The Trip To Italy movie poster

The Trip was a wonderful surprise.  It topped my list of favorite 2011 films and is a mainstay on my Netflix queue. Watching Rob Brydon and Steve Coogan bicker for 90 minutes while traveling though Northern England never gets old. Their impersonations and understanding of each other make for a dynamic duo who have been perfecting their shtick since Tristram Shandy.  The two are so immensely likable that you could spend hours listening to their Michael Caine impersonations. Now, they are back for an Italian adventure full of Alanis Morissette, mini coopers and more Michael Caine impersonations.


The fictional versions of themselves have changed since the first film. Coogan has become more likable and wants to spend more time with his family. Brydon has become more brazen as he cheats on his wife and takes an eight week acting gig in the United States. The one thing that hasn’t changed is that the two have an understanding of each other that allows them to support each other through thick and thin.

The Trip To Italy Rob and Steve

Whether it be riffing on Rob in prison or discussing his lack of similarities with Byron the two are never at a loss for words. They ease into the roles and you can tell they enjoy playing exaggerated versions of themselves. I love watching their personalities interact because it develops a constant stream of one-up-man ship and ramblings. Their zingers occasionally get personal but that is all part of their dueling personas.

The Trip to Italy ocean

This is the third collaboration between Brydon, Coogan and director Michael Winterbottom. They’ve achieved something wonderful with the sequel. They acknowledge the sequel aspect and wisely don’t become too self aware. They could have simply given everyone what they wanted (impersonation battles) and laughed their way to the bank. However, the story has a flowing narrative that allows for character development amid beautiful vistas.

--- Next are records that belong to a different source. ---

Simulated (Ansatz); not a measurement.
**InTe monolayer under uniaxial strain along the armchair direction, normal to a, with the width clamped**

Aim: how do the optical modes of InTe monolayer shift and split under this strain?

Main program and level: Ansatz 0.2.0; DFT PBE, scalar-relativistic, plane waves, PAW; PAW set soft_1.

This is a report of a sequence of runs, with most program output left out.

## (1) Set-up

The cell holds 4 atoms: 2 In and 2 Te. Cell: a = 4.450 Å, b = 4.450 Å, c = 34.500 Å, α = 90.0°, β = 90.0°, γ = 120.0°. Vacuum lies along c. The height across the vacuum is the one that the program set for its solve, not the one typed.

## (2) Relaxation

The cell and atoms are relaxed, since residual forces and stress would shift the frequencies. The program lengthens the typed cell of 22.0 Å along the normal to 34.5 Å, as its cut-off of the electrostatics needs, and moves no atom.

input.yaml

Most importantly, the impersonations don’t feel shoehorned in. They come from an organic place as Brydon feels more comfortable emoting in accents and Steve gets annoyed at the impersonations.The best moments occur when the two team up and have fun roasting cinema. They engage in witty banter that focuses on the Dark Knight Rises 1st AD telling Tom Hardy and Christian Bale that their accents cannot be understood. Or, they make their way through all the James Bond actors with the revelation that Coogan cried at the end of Mama Mia. 

The Trip to Italy

The Trip to Italy is a masterclass of character and humor. I cannot wait to rewatch it and marvel at the scenery and perfectly nasal Michael Caine impersonations. I really love the Before Sunrise trilogy and I hope these two get a final chapter because I really want to see Coogan brag about his Oscar nomination and Alan Partridge success.


4 Comments leave one →
  1. September 8, 2014 7:12 pm

    Better than the first, not because it’s funnier (which it is), but because it really focuses on these two guys, who are they are as entertainers, friends, family-men, and just people in general. More so than they did with the first movie and in a more honest way, too. Good review.